AGP is a dual‑layer protocol that separates what can evolve from how it evolves :

Resource Substrate Protocol Layer (RSPL) defines which internal resources—Prompt, Agent, Tool/MCP/Skill, Environment, Memory—are eligible for evolution and provides registration, retrieval, versioning, rollback and audit interfaces.

Self‑Evolution Protocol Layer (SEPL) governs the safe evolution process, formalizing it as a closed‑loop workflow: Reflect → Select → Improve → Evaluate → Commit. All changes are applied via RSPL’s versioned interfaces rather than direct code patches.

RSPL treats resources as passive entities; any state change must pass through SEPL, preventing uncontrolled black‑box modifications.

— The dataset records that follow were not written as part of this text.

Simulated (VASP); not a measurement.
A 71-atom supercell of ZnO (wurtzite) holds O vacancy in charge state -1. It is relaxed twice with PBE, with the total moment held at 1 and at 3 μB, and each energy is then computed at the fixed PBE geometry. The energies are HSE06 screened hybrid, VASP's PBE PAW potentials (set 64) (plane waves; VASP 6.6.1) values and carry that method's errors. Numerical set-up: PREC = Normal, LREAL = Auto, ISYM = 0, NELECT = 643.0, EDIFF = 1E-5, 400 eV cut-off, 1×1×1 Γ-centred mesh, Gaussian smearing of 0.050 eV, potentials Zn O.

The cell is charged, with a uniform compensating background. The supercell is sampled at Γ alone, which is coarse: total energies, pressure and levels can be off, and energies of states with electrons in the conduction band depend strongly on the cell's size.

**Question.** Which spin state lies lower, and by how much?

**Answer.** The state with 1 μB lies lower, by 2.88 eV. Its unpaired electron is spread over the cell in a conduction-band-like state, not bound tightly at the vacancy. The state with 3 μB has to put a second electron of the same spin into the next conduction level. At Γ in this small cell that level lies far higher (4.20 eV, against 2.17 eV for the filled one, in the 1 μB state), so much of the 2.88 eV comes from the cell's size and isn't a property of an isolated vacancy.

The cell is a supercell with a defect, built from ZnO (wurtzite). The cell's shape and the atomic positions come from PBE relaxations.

Resource Substrate Protocol Layer (RSPL)

RSPL abstracts the five core agent components—Prompt, Agent, Tool/MCP/Skill, Environment, Memory—into protocol‑level resources. Each resource is registered with explicit state, lifecycle, version interfaces and an evolvable flag. The layer offers uniform context managers and service APIs for registration, invocation, version management, rollback, contract generation, and execution tracing.

Because resources are passive, all modifications are forced through SEPL, ensuring evolutions are auditable and reversible.

Self‑Evolution Protocol Layer (SEPL)

SEPL defines the standards for safe evolution. The self‑evolution loop consists of five steps:

Reflect – analyze current performance and failures.

Select – choose candidate resources for improvement.

Improve – generate modifications using any optimization strategy (e.g., Reflection Optimizer, TextGrad, Reinforce++, GRPO).

Evaluate – test the modified resources against validation criteria.

Commit – apply changes through RSPL’s versioned interfaces.

Each iteration produces a traceable, versioned operation rather than an ad‑hoc patch.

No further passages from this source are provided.